This is the code of Transformer Architecture from Scratch Here's a README file for the provided Python code which implements a Transformer model. This README outlines the components of the Transformer architecture, the purpose of each class, and some basic usage instructions.
This Python module implements the Transformer architecture as described in the paper "Attention is All You Need" by Vaswani et al. The implementation is done using PyTorch and includes both the encoder and decoder components.
The Transformer model includes several key components, each defined as a Python class:
-
MultiHeadAttention
: This class implements the multi-head attention mechanism which allows the model to jointly attend to information from different representation subspaces at different positions. -
PositionwiseFeedForward
: A simple feed-forward network applied to each position separately and identically. This consists of two linear transformations with a ReLU activation in between. -
positionEncoding
: This module injects some information about the relative or absolute position of the tokens in the sequence. The positional encodings have the same dimension as the embeddings, so that the two can be summed. -
EncoderLayer
: Each encoder layer consists of a multi-head self-attention mechanism and a position-wise fully connected feed-forward network. This class also applies layer normalization and dropout. -
DecoderLayer
: Similar to the encoder layer, but in addition to the two sub-layers, the decoder inserts a third sub-layer, which performs multi-head attention over the output of the encoder stack. -
Transformer
: The full Transformer model which stacks multiple encoder and decoder layers and provides the interface for processing input and generating output.
The Transformer
class is the main model which can be instantiated and used directly in a training or inference pipeline. Here's a simple example of how to instantiate and use the Transformer:
from model import Transformer
# Configuration
src_vocab_size = 8000
tgt_vocab_size = 8000
num_layers = 6
num_heads = 8
d_model = 512
d_ff = 2048
max_seq_len = 100
dropout_rate = 0.1
# Instantiate the model
model = Transformer(
src_vocab_size,
tgt_vocab_size,
num_layers,
num_heads,
d_model,
d_ff,
max_seq_len,
dropout_rate
)
# Example input (batch size, sequence length)
src = torch.randint(0, src_vocab_size, (10, 50))
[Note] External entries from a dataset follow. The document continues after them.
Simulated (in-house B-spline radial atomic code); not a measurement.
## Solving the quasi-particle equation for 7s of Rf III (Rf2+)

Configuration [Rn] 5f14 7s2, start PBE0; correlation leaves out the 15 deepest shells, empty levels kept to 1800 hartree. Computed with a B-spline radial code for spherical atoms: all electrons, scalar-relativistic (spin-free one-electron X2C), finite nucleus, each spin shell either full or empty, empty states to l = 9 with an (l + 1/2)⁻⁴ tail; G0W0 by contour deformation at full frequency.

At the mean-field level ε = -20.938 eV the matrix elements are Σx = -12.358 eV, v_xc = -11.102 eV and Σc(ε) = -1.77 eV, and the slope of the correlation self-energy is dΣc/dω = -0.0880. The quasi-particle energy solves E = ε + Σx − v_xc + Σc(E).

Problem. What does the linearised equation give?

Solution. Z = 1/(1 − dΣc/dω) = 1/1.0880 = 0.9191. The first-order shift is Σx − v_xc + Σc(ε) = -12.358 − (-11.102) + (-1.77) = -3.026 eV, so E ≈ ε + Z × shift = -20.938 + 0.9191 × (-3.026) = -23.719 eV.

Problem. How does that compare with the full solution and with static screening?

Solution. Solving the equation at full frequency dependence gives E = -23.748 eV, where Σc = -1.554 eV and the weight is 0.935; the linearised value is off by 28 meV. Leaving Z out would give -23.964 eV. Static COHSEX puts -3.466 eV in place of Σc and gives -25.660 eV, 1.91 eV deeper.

tgt = torch.randint(0, tgt_vocab_size, (10, 50))
# Forward pass
output = model(src, tgt)
To use this module, you need to have Python and PyTorch installed. The code is compatible with PyTorch 1.x versions.
- Install PyTorch according to the instructions on the official website: https://pytorch.org/get-started/locally/
- Clone the repository containing this module.
- Import and use the module as demonstrated above.